It means different things to different people.
There are so many different types of projects to manage. Whether it is a detailed and complicated construction or real estate development project. Or a product launch. Or just getting your business up and running.
So what defines a project? Basically you have a goal and a due date and steps that are necessary to get there. If you have those things you have a project.
Now you can get really detailed and complicated and require someone certified by the Project Management Institute to run it. And get into all kinds of risk analysis.
But outside of the big corporations, you really don’t make things that complicated. Basic project management is fairly straightforward. And a these 5 Keys to Managing a Successful Project should get you on your way.
1) When Does It Need To Be Done?
What’s your completion deadline How critical is it that you beat that deadline? What happens if you don’t hit it? Here you’re trying to decipher when you need to be done and how important it is that you make it happen.
For example, if you were building a swimming pool at your home, there’d be a big difference between just wanting it to be ready sometime before summer and having it for a 4th of July pool party after you’ve already invited 50 people.
2) What Are The Critical Steps?
Knowing the steps that are required along the way and which ones need to happen before others is the puzzle pieces you use to construct the path to a successful project completion on time.
You must also separate critical steps that impact the next in line versus steps that can be handled concurrently but won’t push the overall schedule if they are delayed a little.
When constructing your schedule don’t get distracted by steps that don’t impact the overall schedule.
With the pool example, you need to create a design (such as a blueprint). Then dig a hole. Install plumbing for the drain and filtering system. Pour concrete. Tile/finish the surface over the concrete. Fill with water. Balance the water pH levels. And have your pool party!
Those things need to happen in order and are part of the critical path. Things like ordering the concrete could be done early enough to not be a critical path item. But if you can’t get the concrete delivered on the day you’ve scheduled it, then it could well become part of the critical path and push your schedule out by that delay.
After you’ve identified the steps, assign timelines to each critical step. Then add those durations together to get your overall project duration.
Subtracting the project duration from the due date backs into the start date you must meet in order to complete the project on time – and have a pool for your pool party.

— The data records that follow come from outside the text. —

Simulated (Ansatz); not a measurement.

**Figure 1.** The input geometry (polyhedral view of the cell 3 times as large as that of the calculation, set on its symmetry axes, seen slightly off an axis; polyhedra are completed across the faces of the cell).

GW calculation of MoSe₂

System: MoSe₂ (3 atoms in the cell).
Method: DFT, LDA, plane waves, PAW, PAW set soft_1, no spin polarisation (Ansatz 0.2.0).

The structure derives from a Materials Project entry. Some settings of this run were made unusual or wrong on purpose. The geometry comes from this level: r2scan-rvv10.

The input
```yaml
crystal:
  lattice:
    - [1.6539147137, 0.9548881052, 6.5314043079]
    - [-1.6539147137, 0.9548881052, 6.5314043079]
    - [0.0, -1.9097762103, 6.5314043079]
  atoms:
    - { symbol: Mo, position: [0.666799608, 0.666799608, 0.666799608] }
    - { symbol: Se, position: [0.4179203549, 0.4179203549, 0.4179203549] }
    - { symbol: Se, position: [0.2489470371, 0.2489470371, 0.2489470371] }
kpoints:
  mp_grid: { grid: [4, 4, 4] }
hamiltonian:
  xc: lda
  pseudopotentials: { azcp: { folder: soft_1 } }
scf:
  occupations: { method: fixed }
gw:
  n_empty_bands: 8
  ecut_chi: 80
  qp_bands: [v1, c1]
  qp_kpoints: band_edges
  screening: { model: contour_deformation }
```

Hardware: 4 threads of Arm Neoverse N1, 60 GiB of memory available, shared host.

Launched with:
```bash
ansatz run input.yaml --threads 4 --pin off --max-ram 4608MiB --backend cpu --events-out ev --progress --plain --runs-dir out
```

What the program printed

3) Critical Path Durations
Now we talked about durations under the “Critical Steps”. But how do you come up with these durations?
There are a few ways to get there. This is where the art comes in. And it is probably the most disputed subject when it comes to project management (other than maybe price) – particularly between contractor and client.
Here’s how you can get to a fairly reliable number.
- How many hours/days does it take to do the task?
- What does the contractor/expert suggest/predict?
- How complex is it? (i.e. what can go wrong? The more complex or more people involved in the task, the more likely something will go sideways and push out the task completion date)
- How motivated/committed is the person performing the task? (if it is you and it must happen, it is more likely to get done on schedule; if it is a contractor and there is a significant penalty clause in the contract for missing your completion date, it is likely he’ll finish on time)
No matter what number you come up with for your task durations, make sure to add a buffer for contingencies.
Different projects are more or less solid on their overall forecasts but I’d generally suggested 10% to 20% extra time for a fairly straightforward and predictable project, on up to 25% to 50% or even more for a project with a lot of unknowns or uncommitted contractors (such as where they’re doing five other projects and will get to yours when they have time).
4) What Are Your Resources?
Do you have enough time to meet your goal once you’ve laid out the start date, end date, and the durations that got you there? Whether you do or don’t, those durations are impacted by the resources you throw at the project. Whether that is money, staff time, contractors, having an active project manager involved, whatever. And those choices will impact the schedule and the cost.
Just like on the schedule side, you should also plan to add costs over what your contractor quote was or your personal cost assessment. Projects typically run over budget. The reason they do that is often the cost elements are not as fully defined as they would need to be to avoid change orders and time delays.
By budgeting in a 10-25%, or even larger, buffer, you can avoid painful surprises at the end of the project.
5) Assessing Progress and Following Up
And this is the second most important element after locking down the durations, and that is evaluating progress and following up.
People are human. If they aren’t being asked about progress they will often get sidetracked. And then your project takes a back seat to their other projects or workload. If it is a critical project you must follow up often. Typical projects will have weekly and monthly reviews. But often for a shorter duration project you may require daily or hourly answers. Or updates at certain milestones.
Just make sure you’re following up. By doing so you’ll give your project a good chance of getting done on time and on budget.
So get that project done…and enjoy the pool party!